Oracle Corporation

Senior Site Reliability Engineer

Oracle Corporation$130K — $170K *
Information Technology
8 - 10 years of experience
Job Overview by Ladders

Qualifications

  • 8+ years of experience in software engineering or infrastructure management, or relevant education and experience combination
  • Proven ability in managing operating systems and troubleshooting various environments
  • Minimum 3 years of automation experience
  • Minimum 3 years of programming and/or scripting experience
  • Ability to communicate technical information effectively across teams

Responsibilities

  • Design and architect infrastructure for reliability and functionality
  • Forecast and manage capacity needs to ensure system performance
  • Monitor service health and document performance metrics
  • Perform incident response and root cause analysis on production issues
  • Develop automation tools for monitoring and issue remediation
  • Experiment with new tools to improve performance and adherence to security standards
  • Collaborate across teams to align on goals and stakeholders' needs

Benefits

  • Work with cutting-edge cloud technologies
  • Opportunity for continuous learning and professional development
  • Collaborate with cross-functional teams
  • Access to advanced monitoring and observability tools
  • Contribute to improving service reliability in a mission-critical environment
Full Job Description
Job Description

We are looking for a Site Reliability Engineer 3 to support mission-critical cloud services and production operations. The role focuses on improving service reliability, reducing operational risk, automating repetitive tasks, and driving faster detection and resolution of issues.

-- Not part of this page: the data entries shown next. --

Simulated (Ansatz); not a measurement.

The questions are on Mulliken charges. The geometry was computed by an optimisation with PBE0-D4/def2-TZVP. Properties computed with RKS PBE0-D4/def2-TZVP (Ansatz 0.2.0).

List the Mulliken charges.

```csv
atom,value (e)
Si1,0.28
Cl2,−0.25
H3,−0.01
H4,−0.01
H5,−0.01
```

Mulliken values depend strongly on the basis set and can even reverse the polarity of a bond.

The engineer will work closely with development, infrastructure, security, and operations teams to monitor service health, troubleshoot production issues, participate in incident response, improve observability, and implement reliability best practices. This role also includes analyzing recurring failures, building automation, supporting deployments, and contributing to capacity planning, disaster recovery, and operational readiness.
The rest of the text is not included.